Tuesday, January 21, 2014

MY MAID MEERA



 She looked efficient and dependable and did not ask me the usual questions others did. She did not want to know if I had a Tata sky connection with SUN TV channel..if my children ate more than 4 rotis each…if we had parties  3 days a week…if we had relatives dropping in every now and then. She had only one query: If I’d leave the house for her to mind while I’m at away at work!  When I said I’d prefer locking up, she gave a determined sigh and agreed to work for me.”  I don’t want the hassles of being responsible for your house.  I think I’ll work for you.”  Short of clutching her to my bosom, I was over-whelmed with gratitude. When we had moved into the new colony, I had been warned by the watchman that maids are very choosy and difficult to come by.
Meera moved into our service quarters with her husband, three sons and a huge portrait of Ganaeshji.Very garrulous, she reels off all her good qualities to me as she goes about her chores.  Not daring to shut her up,  I make suitable sounds of awe and let her go on. I’ve discovered that the more she brags about her prowess, the better my floors shine and vessels sparkle!  As for her, the only thing that impresses her about me is my pooja room.  While she is chopping onions, she spews her philosophy-about  her being dedicated to her work which is worship-about fulfilling her ‘karma’ of her previous birth,-of praying to God for health so  that she can please discerning home makers like me!

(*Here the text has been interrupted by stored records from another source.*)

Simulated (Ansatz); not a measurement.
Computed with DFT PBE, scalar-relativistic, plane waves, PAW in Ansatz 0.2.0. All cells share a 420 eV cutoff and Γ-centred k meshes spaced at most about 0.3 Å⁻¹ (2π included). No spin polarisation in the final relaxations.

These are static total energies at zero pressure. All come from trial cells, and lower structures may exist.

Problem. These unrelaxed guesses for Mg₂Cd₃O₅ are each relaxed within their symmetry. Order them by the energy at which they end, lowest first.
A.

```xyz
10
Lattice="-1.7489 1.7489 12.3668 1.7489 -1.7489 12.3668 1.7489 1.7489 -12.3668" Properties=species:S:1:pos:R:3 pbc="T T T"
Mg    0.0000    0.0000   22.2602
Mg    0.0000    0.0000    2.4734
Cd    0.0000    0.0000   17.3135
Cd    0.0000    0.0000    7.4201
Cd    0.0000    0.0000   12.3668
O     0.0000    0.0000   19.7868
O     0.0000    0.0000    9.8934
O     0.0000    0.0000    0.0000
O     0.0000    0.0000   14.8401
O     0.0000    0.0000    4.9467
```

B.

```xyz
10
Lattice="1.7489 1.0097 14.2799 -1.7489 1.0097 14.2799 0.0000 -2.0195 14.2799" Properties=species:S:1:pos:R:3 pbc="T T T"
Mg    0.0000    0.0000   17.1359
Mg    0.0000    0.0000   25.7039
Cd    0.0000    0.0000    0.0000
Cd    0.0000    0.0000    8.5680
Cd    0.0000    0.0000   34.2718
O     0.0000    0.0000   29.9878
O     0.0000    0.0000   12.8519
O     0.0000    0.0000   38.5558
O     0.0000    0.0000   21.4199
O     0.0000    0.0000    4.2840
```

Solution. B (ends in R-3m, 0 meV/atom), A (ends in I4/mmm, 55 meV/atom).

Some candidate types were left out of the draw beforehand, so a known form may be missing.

I can’t help admiring the woman who though uneducated, has worked out her own equations for happiness. I feel ashamed at my intolerance of a woman who does not shy away from washing my dinner plate, to keep her home and hearth, while I can pretend to listen intently to the meaningless chatter of my friends at a cocktail party!  Chastising my hollow values, I have become generous about lending my ear to Meera.
She is fascinated by my computer.  The only time she ceases her incessant chatter is when she sees me working on it.  For some reason, she finds it fascinating and dusts it with veneration. Discovering the secret of silencing her, I rush to my system every time she starts off!!
Imagine my chagrin when I realized the repercussions of Meera's weakness for my computer. At all odd hours, I found strangers at my door, wanting me to type 3 copies of an application form or 10 copies of a CV!  Puzzled by this, I asked one of them why they came to me.  “Your maid told us that you do typing work and very well too.  So instead of going to a roadside job typist, we decided to come to our colony typist!”  Thanks to Meera, a new business opportunity knocks at my door!